The homes share a common wall, which significantly reduces their overall footprint. The surrounding open landscaping accommodates geothermal wells and adjacent trees. Drought-tolerant plantings and permeable driveway pavement retain groundwater and reduce the need for potable-water irrigation. More than 75 percent of on-site construction waste was recycled. And the site’s ready access to public transit and other community resources earned further LEED credit.
Other resource-conserving elements include high-efficiency gas furnace and air conditioner units, low-flow bathroom fixtures and faucets, spray foam insulation for the walls and roof, Energy-Star appliances, fluorescent and LED light fixtures, and low-VOC paints and sealants.

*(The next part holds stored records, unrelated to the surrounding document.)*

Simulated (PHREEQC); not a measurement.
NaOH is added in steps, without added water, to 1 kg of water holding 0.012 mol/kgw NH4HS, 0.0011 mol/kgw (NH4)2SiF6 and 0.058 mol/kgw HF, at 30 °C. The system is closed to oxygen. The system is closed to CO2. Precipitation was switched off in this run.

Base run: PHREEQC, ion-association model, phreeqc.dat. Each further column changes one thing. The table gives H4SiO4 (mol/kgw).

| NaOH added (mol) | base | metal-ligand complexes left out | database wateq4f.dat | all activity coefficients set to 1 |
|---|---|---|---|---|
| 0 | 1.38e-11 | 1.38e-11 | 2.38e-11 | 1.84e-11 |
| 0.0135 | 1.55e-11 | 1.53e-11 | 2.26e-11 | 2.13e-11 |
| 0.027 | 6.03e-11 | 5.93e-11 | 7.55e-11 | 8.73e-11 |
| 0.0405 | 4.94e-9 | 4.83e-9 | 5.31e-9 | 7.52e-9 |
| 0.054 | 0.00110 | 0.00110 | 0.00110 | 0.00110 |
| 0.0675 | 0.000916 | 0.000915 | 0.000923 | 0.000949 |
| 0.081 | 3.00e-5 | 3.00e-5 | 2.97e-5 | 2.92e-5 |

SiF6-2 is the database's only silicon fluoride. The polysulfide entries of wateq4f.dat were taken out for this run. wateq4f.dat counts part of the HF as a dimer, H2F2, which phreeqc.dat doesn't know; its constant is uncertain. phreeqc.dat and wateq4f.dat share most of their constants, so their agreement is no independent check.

“Our design encompasses both aesthetics and efficiency,” says Kristine Hesse, LEED-AP, the architect for this project and a principal at Cole & Denny. “Efficient land management and energy savings were top priorities for our client,” she says. “The contractor wanted the experience of doing a LEED project. And the seminary was interested in getting LEED certification, even if they had to pay a little bit more. It was truly a team effort and fits in with the culture of Alexandria as a whole in this day and age.”
Alexandria’s recent adoption of energy conservation and green building design standards aligns with VTS’s sustainable ethos. “We view LEED as an important investment tool providing greater operational efficiency and long-term benefits for all of our buildings,” says VTS Facilities Manager Dave Mutscheller. He notes also that the LEED certification process reinforced the seminary faculty’s and students’ appreciation of their pastoral setting in an otherwise bustling area of Alexandria.
Kim Carr, LEED-AP, assistant commercial project manager at Harry Braswell, foresees more residential projects pursuing LEED over time, though she says certification is currently more prevalent among commercial structures. “As architects and contractors incorporate more of LEED’s concepts and practices, we will likely see greater adoption of green building standards among both commercial and residential projects,” she says.
Likewise, VTS will continue pursuing green building principles, both as an integral part of resource-efficient physical plant operations and for the sake of environmental stewardship. “The Seminary Board of Trustees is deeply committed to witnessing the importance of the environment in all our building projects,” says VTS Dean and President, the Very Reverend Ian Markham. “We are proud that the recently constructed townhouses received LEED certification. Going forward, environmental values will remain a top priority for our design and campus planning portfolios.”